Thursday 23 May 2024

Beethoven from the Smetana String Quartet

One can easily overlook the music of Ludwig van Beethoven. I have had his only opera, Fidelio, on my shelves for nearly 30 years now, and never listened to it. And I would feel no loss if I never heard his fifth symphony again, nor the bombastic finale of the ninth. All his life, he had no long-term patron or employer, and was forced to earn his living from crowd-pleasing music. Occasionally, as in his 'old age' (he was only 57 when he died) he wrote music just for himself.
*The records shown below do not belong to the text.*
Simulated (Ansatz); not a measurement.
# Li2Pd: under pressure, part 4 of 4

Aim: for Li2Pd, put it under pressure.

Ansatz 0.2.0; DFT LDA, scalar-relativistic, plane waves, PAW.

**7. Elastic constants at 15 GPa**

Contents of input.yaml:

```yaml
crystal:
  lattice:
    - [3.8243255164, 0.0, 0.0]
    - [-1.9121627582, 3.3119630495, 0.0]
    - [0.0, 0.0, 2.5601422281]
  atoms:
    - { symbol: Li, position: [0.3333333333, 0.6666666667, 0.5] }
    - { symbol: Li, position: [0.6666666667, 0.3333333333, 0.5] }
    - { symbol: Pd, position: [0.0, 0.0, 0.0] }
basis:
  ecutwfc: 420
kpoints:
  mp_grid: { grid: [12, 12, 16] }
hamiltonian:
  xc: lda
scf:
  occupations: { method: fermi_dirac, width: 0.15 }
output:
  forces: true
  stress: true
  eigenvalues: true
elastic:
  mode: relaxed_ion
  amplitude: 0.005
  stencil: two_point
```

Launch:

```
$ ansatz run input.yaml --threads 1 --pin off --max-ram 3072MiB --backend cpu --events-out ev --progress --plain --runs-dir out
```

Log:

I have just been re-listening to his string quartet opus 130 in B flat major. Surely the Cavatina followed by the Grosse Fuga finale are among a chosen few at the summit of all music? In these two movements, Beethoven raises music to new heights. Music to which I am never tired of listening.

My chosen CD this time round was the Smetana String Quartet, Czech string quartet players playing Beethoven and really well recorded and balanced by Supraphon, my favourite company for string quartet recordings. Contentment all round.


Tuesday 21 May 2024

Acquaragia Drom

Decades ago, in a record store in Paris (in the days when there were such things) I picked up, out of curiosity, a CD by a group of Adriatic gypsies who called themselves Acquaragia Drom. The group appeared to travel around in a tour bus and consisted of three men and two women. Instrumentarium was guitar, accordion, violin, clarinet, bass clarinet, and 'tromba de' zingari'. The music alternates between European, Indian, and 'Arab'. Throughout over two decades, this one CD has given me immense pleasure. Listening to it again today, I could not help but reflect on just how far popular / folk music has deteriorated with the advent of all-embracing American/African popular music, with its omnipresent guitar strumming, beat, and bongo drumming, all in relentless 4/4 time. No violins, no clarinets, no accordions, and everything synthesised and amplified via advanced electronics. Modern music has a lot to answer for. Modern folk (or "people's") music is to music what Bach is to Stockhausen. "Stockhausen? I think I once trod in some" quipped Thomas Beecham.